Vertical and horizontal operations

In SIMD terminology, each vector has a certain “width” (number of lanes). A vector processor is able to perform two kinds of operations on a vector:

Vertical operations: operate on two vectors of the same width, result has same width

Example: vertical addition of two f32x4 vectors

  %0     == | 2 | -3.5 |  0 | 7 |
              +     +     +   +
  %1     == | 4 |  1.5 | -1 | 0 |
              =     =     =   =
%0 + %1  == | 6 |  -2  | -1 | 7 |

Horizontal operations: reduce the elements of two vectors in some way, the result's elements combine information from the two original ones

Example: horizontal addition of two u64x2 vectors

  %0     == | 1 |  3 |
              └─+───┘
                └───────┐
                        │
  %1     == | 4 | -1 |  │
              └─+──┘    │
                └───┐   │
                    │   │
              ┌─────│───┘
              ▼     ▼
%0 + %1  == | 4 |   3 |

Performance consideration of horizontal operations

The result of vertical operations, like vector negation: -a, for a given lane, does not depend on the result of the operation for the other lanes. The result of horizontal operations, like the vector sum reduction: a.sum(), depends on the value of all vector lanes.

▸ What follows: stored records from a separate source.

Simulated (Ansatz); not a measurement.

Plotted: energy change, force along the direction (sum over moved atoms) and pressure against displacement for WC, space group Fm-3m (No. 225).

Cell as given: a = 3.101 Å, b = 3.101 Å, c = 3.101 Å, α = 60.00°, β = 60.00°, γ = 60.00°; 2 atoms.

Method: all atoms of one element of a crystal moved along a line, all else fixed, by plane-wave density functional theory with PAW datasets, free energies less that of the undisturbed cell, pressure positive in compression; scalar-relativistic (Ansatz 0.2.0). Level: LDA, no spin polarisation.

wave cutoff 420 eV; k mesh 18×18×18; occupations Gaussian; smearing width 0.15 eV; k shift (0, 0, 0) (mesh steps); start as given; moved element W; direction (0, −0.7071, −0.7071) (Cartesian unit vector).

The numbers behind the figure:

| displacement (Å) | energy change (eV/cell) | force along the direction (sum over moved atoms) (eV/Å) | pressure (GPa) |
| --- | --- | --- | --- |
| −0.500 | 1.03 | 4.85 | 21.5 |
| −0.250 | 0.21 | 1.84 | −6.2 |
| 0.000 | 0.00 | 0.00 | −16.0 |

In virtually all architectures vertical operations are fast, while horizontal operations are, by comparison, very slow.

Consider the following two functions for computing the sum of all f32 values in a slice:

fn fast_sum(x: &[f32]) -> f32 {
    assert!(x.len() % 4 == 0);
    let mut sum = f32x4::splat(0.); // [0., 0., 0., 0.]
    for i in (0..x.len()).step_by(4) {
        sum += f32x4::from_slice_unaligned(&x[i..]);
    }
    sum.sum()
}

fn slow_sum(x: &[f32]) -> f32 {
    assert!(x.len() % 4 == 0);
    let mut sum: f32 = 0.;
    for i in (0..x.len()).step_by(4) {
        sum += f32x4::from_slice_unaligned(&x[i..]).sum();
    }
    sum
}

The inner loop over the slice is where the bulk of the work actually happens. There, the fast_sum function perform vertical operations into a vector, doing a single horizontal reduction at the end, while the slow_sum function performs horizontal vector operations inside of the loop.

On all widely-used architectures, fast_sum is a large constant factor faster than slow_sum. You can run the slice_sum example and see for yourself. On the particular machine tested there the algorithm using the horizontal vector addition is 2.7x slower than the one using vertical vector operations!